In short

Sometimes, people use computers in a way that taxes their hardware and can eventually lead to CPU or BIOS failure. When it does happen, there might not be any warning. Users can go from using a computer normally to a black screen almost instantly. So:

  1. Is there a way to tell users in laymen's terms that they will need to repair or replace their machine soon?
  2. How can machines guide users toward using computers in a way that is more sustainable for the life of the machine and the machine's intended use?
  3. Are there any studies about this?

More details

When a machine's BIOS fails or especially when its CPU fails, the machine has far less ability to give users helpful feedback about the current system status. Depending on what went wrong, users may be faced with the Black Screen of Death and unable to interact with their operating system's GUI. So users have to resort to documentation that is often not designed for them in order to figure out what is wrong. More often than not, it leads to giving up and buying a new machine - and possibly losing any data that they haven't backed up or stored in the cloud. This may be profitable for computer companies (a dark pattern in customer experience?), but it is bad for users.

(Note: I tagged this as "graceful degradation" not in terms of how that term applies in web design - e.g. using a site with older browsers - but in terms of fault tolerance due to hardware failure. On Wikipedia, "graceful degradation" redirects to "fault tolerance".)

What I would like to know

I'm wondering if any operating systems or computer manufacturers proactively help users to use their machines more sustainably, without making them open an external utility such as Task Manager and with using plainer language than Task Manager uses. I would also like to know if any operating systems or computer manufacturers monitor users' machines to let them know that parts are about to fail or need to be replaced, without making them look at documentation and guess after a failure occurs.

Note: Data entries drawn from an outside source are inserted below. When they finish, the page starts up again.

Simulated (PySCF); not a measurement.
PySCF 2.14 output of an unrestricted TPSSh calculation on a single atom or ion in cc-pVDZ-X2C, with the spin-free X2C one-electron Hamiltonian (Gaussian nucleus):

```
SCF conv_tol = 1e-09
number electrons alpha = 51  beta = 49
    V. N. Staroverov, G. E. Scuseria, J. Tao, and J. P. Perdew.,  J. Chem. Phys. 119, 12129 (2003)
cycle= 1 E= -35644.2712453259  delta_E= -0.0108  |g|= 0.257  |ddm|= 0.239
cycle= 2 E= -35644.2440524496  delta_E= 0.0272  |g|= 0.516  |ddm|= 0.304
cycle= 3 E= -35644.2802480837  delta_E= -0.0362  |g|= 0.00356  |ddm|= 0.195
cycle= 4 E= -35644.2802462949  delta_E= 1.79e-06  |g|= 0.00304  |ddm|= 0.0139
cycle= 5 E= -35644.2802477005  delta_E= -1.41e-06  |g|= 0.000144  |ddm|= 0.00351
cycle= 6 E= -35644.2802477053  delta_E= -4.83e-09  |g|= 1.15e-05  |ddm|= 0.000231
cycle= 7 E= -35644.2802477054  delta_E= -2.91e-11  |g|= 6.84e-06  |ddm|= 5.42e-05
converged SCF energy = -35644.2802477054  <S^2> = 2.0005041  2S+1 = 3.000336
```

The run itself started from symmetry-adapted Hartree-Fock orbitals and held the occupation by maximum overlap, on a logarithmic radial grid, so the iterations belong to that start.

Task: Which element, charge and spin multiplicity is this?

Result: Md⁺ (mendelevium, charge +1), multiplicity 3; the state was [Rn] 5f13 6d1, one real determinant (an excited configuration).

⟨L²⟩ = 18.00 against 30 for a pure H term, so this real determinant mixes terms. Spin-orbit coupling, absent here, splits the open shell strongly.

In particular, I'd like to know if there are any studies or research (not subjective opinions) showing how this can be done and if/why current ways of doing this are not supporting the interests of end users (i.e. supporting their goal of not having their machines die).

There are utilities that measure CPU heat and other metrics at a low level, but these tend to be geared toward expert users, who have to know that these tools exist and have a fairly strong knowledge of computer hardware. I'm asking this more in line with how more average users can more easily process their computer's "end of life" and avoid losing their machines.

  • CPUs and BIOS don't tend to 'wear out' due to 'email and facebook use'. I'm not sure the premise of the question is valid.
    – DA01
    Sep 23, 2015 at 18:25
  • As for why computers don't tend to have a lot of failsafes, it's the same as with most products: Consumers want a cheaper price point. So, if 'load' was actually a 'burden' on the CPU, then it's a cheap CPU. And if it's a cheap CPU, this is not a computer being marketed at people that want the additional cost of 'CPU is wearing out' warning systems. Those people just buy better systems...where you would rarely need a 'CPU is wearing out' warning system.
    – DA01
    Sep 23, 2015 at 18:26

1 Answer 1


Most systems do already have failure warnings in place - the trouble is that they can't tell is something is about to fail until it does and, even when they do know that something's wrong, they can't tell if it's going to be a problem to you or not.

The failures you described sound like the power supply has died. If that is the case then the CPU will have no clue that the PSU is about to fail until it goes pop!

Most systems will tell you if they are experiencing a lack of communication from non-vital hardware (something like: "Ethernet card is unresponsive") and, because not all systems are built/configured/used in the same way, it's up to you to decide if you need a new machine, if you can repair the fault, or if you can simply ignore it.

The amount of logic required to add a software layer to monitor and report every parameter of your machine's health and then decide, based on your set-up and usage, which measurements it should warn you about would make your system slow and difficult to use and that, in turn, is likely to trigger the warnings!

  • The power supplies actually seem to be fine. I've replaced one of the machines already. The new machine works with both the old power supply and the new one.
    – David
    Sep 21, 2015 at 16:38
  • 1
    @David, I'm afraid the case still stands: there is no way the CPU can know of a fatal failure before it happens without a ridiculous amount of extra software getting in the way of normal usage. Sep 21, 2015 at 17:25
  • Most of the Failures are Real-time. Whereas others can be caught as an Exception. The Real-Time failures cannot be predicted and a message cannot be shown as to what might have went wrong. For the Exceptions, an error code is shown. Sep 22, 2015 at 15:16
  • I've changed the question to focus more on how UIs should educate users on using computers in a way that takes good care of the machine (in terms of the load placed on it). Still would like to see studies on this.